WIP: Add GED transformer
What does this implement/fix?
Adds transformer for generalized eigenvalue decomposition (or approximate joint diagonalization) of covariance matrices. It generalizes xdawn, csp, ssd, and spoc algorithms.
Additional information
Steps:
- [x] test that it outputs identical filters and patterns as child classes for all tests by adding temporary
assert_allclosecalls in code - [x] cover tests for _GEDTransformer and core functions
- [x] add _validate_params to _XdawnTransformer
- [x] add feature to perform GED in the principal subspace for Xdawn and SPoC
- [x] add option for CSP and SSD to select restr_type and provide info for CSP
- [x] add entry in mne's implementation details
- [x] move SSD and Xdawn pattern computation from np.linalg.pinv to mne's pinv
- [x] change SSD's multiplication order for dimension reduction for consistency
- [x] fix SSD's filters_ shape inconsistency
- [x] move mne.preprocessing._XdawnTransformer to decoding and make it public
- [x] rename _XdawnTransformer method_params to cov_method_params for consistency
- [ ] SSD performs spectral sorting of components each time .transform() is applied. This could be optimized by sorting filters_, evals_ and patterns_ already in fit and will suit current GED design better
- [ ] in SSD's .transform() when return_filtered=True, subsetting with self.picks_ is done two times - looks like bug
- [ ] remove
assert_allclosecalls in code - [ ] clean up newly redundant code from the child classes
- [ ] complete tests for child classes
- [ ] perhaps ssd should use mne.cov.compute_whitener() instead of its own whitener implementation. It won't be identical, but conceptually seems to do the same thing
Then it should be ready for merge!
Already have a failure but fortunately it's just a tol issue I think:
mne/decoding/tests/test_csp.py:444: in test_spoc
spoc.fit(X, y)
mne/decoding/csp.py:985: in fit
np.testing.assert_allclose(old_filters, self.filters_)
E AssertionError:
E Not equal to tolerance rtol=1e-07, atol=0
E
E Mismatched elements: 1 / 100 (1%)
E Max absolute difference among violations: 9.04019248e-09
E Max relative difference among violations: 1.11806536e-07
E ACTUAL: array([[ 2.037415, 1.424886, 2.718162, -3.07798 , -3.862132,
E 1.412549, -3.821452, 1.276637, 1.899782, -2.389858],
E [ 11.534231, -22.178034, -12.321628, -52.410096, 62.876084,...

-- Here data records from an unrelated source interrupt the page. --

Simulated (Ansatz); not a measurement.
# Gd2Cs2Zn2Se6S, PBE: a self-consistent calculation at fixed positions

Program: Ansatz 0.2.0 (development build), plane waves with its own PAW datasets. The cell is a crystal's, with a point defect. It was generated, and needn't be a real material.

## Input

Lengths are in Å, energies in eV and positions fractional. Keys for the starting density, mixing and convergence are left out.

E DESIRED: array([[ 2.037415, 1.424886, 2.718162, -3.07798 , -3.862132,
E 1.412549, -3.821452, 1.276637, 1.899782, -2.389858],
E [ 11.534231, -22.178034, -12.321628, -52.410096, 62.876084,...
I would just bump the rtol a bit here to 1e-6, and if you know the magnitudes are in the single/double digits then an atol=1e-7 would also be reasonable (could do both).
Thanks! Interesting how it passed macos-13/mamba/3.12, but didn't pass macos-latest/mamba/3.12
It might be that the small difference between filters_ will propagate and increase in patterns_, so rtol/atol won't be much of help for patterns_. But let's see
Different architectures, macos-13 is Intel x86_64 and macos-latest is ARM / M1. And Windows also failed, could be use of MKL there or something. I'm cautiously optimistic it's just floating point errors...
@larsoner, I think I covered tests for the core GEDTransformer cases. Could you check that it's enough and I can move to the next step?
Thanks Eric!
Great that the
assertstatements are passing! Just a few comments below. Also, can you see if you can get closer to 100% coverage here? https://app.codecov.io/gh/mne-tools/mne-python/pull/13259
That's a cool tool, like that! Will do
FYI I modified your top comment to have checkboxes (you can see how it's done if you go to edit it yourself) and a rough plan. Can you see if the plan is what you have in mind and update accordingly if needed? Then I can see where you (think you) are after your next push, and when you ask "okay to move on" I'll know what you want to do next 😄
Alright :)
Hi @larsoner! Is there anything else I should improve before moving on to the next steps?
Also, could you please confirm that I'm not confused with these two?
- SSD performs spectral sorting of components each time .transform() is applied. This could be optimized by sorting filters_, evals_ and patterns_ already in fit and will suit current GED design better.
- in SSD's .transform() when return_filtered=True, subsetting with self.picks_ is done two times - looks like bug.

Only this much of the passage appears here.